Thursday, September 1, 2011

Sun hat and poetic justice

Made a sun hat for Bobo today. After about two days of surfing the internet for tutorials, patterns, ideas and about two hours of going over each and every piece of fabric in my collection, I finally decided what to make and how to make it. What remained then was to squeeze in the requisite peaceful time.

Both Bobo and her Dad slept off in the afternoon allowing me just what I needed. I got to work furiously and after a really well-timed affair, finished the hat just before the munchkin woke up and cried for her afternoon meal of cerelac.

I always chide myself for not resting when I get the time, and then complaining of fatigue and exertion. When two-thirds of the family in the house was asleep, there was honestly nothing stopping me from getting my shut-eye. But that's not who I am. The creative satisfaction that I got from completing my project and executing it to perfection was a lot more valuable than a few minutes' worth of sleep. But what really took the cake was seeing the newly crafted hat sit daintily on Bobo's head.

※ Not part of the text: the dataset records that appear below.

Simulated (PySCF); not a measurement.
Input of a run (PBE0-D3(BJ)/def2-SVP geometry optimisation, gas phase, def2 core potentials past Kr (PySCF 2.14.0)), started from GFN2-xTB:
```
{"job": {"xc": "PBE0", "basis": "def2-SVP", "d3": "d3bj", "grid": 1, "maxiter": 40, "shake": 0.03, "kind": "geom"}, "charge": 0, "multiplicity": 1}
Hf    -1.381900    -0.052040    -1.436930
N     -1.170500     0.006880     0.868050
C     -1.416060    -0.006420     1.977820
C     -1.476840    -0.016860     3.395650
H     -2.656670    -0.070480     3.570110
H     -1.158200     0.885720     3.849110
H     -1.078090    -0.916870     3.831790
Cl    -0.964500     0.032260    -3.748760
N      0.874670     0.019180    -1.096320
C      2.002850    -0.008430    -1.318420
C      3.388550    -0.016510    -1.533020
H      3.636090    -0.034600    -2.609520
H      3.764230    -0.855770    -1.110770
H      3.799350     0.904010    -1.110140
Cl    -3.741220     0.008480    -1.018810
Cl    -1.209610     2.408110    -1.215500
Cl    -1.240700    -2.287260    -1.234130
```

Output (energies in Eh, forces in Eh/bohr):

Watching my little daughter in my own creation has always been a priceless moment for me. It was then that it suddenly hit me... it was so meant for me to have a daughter. It felt almost like poetic justice, because I simply failed to see it before! Not that I would not have carried forth my pursuits had it been a boy, but now I am literally spoilt for choice on options - clothes, accessories, you name it! And who knows, just like I took over the 'craftiness' from my own mother, someday my little girl might take it over from me!!